The head of the San Francisco Bay area’s public transit system wants to install newer video cameras and back them with “cutting edge video analytics.”


A BART train arrives in Pleasant Hill, California, in March, 2015. (Utilizer)

Three homicides in the span of a week last month on the San Francisco area’s public-transit system punctuated a general rise in violent crime that has prompted officials to conduct a “top-to-bottom” security review. Now, the Bay Area Rapid Transit’s board of directors is set to consider a series of technology-driven reforms and upgrades at its meeting Thursday.

Included in the proposals, which BART General Manager Grace Crunican is calling a “Safety and Security Action Plan,” are plans to improve employee security training, add taller physical barriers to deter fare jumpers and implement a monitoring system with “cutting edge video analytics.”
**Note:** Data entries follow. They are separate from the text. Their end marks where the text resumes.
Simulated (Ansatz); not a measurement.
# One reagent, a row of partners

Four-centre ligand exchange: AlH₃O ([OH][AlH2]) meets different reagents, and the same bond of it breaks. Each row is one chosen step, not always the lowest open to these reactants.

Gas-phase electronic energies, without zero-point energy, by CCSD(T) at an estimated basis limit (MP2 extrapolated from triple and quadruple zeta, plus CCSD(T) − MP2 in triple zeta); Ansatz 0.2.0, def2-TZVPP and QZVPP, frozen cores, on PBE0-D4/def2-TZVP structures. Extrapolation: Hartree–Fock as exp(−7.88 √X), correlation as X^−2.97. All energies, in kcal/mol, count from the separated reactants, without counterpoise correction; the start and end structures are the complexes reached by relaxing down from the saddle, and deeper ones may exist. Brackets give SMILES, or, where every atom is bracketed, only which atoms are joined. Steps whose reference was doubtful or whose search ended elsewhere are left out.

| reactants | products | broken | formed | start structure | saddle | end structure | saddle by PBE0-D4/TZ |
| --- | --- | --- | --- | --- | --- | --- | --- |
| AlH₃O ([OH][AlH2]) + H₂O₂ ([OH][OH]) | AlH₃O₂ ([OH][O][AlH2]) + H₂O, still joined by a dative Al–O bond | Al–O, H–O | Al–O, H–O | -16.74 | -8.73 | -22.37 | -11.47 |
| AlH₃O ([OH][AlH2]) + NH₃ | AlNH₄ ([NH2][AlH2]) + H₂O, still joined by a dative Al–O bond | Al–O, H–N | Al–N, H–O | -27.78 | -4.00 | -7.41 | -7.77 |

BART already has nearly 4,000 video cameras installed at its rail stations and parking lots. A new system integrated into those cameras would be capable “of monitoring thousands of simultaneous video streams and automating response recommendation” to police.

“The system automatically detects when normal patterns are disrupted, and it then sends an alert to dispatch to monitor the area,” an agency press release states.

A system-wide implementation “could take” 12 months and cost $4 million initially and $1.3 million in ongoing costs. Crunican also suggested spending $15 million to replace the existing cameras with high-definition cameras over the next four-and-half years. In total, Crunican’s proposals will cost BART an estimated $28 million.

Nick Josefowitz, a member of the BART board, told KGO-TV he wants to explore whether facial recognition systems could be integrated into the cameras, but a BART spokeswoman Anna Duckworth told StateScoop that facial recognition is not being considered.

“We are not introducing a facial recognition technology now because we need to know more about its effectiveness and flaws,” Duckworth wrote in an email. “We are also not introducing anything that would allow the agency to track or store cell phone information.”

One of the recommendations in the director’s plan has already been implemented — on Monday, the BART Police Department temporarily cancelled all off days for its officers and scheduled all its patrol officers, community service officers and dispatchers to work six 10-hour days a week.

The increased police presence follows the July 22 death of 18-year-old Nia Wilson, who fatally stabbed in an incident that also left her 26-year-old sister wounded; 27-year-old John Lee Cowell has been charged with murder and attempted murder.

“BART has always been focused on public safety but it’s clear that we must do even more,” Crunican said. “The tragic murder of Nia Wilson has deeply saddened everyone at BART as well as the communities we serve.  Our riders are demanding that we do more to maintain public safety and this plan offers multiple new initiatives we can immediately begin to roll out.”

A day before Wilson’s death, a homeless man named Don Stevens was punched by another man at a BART station and died after falling to the platform, police said.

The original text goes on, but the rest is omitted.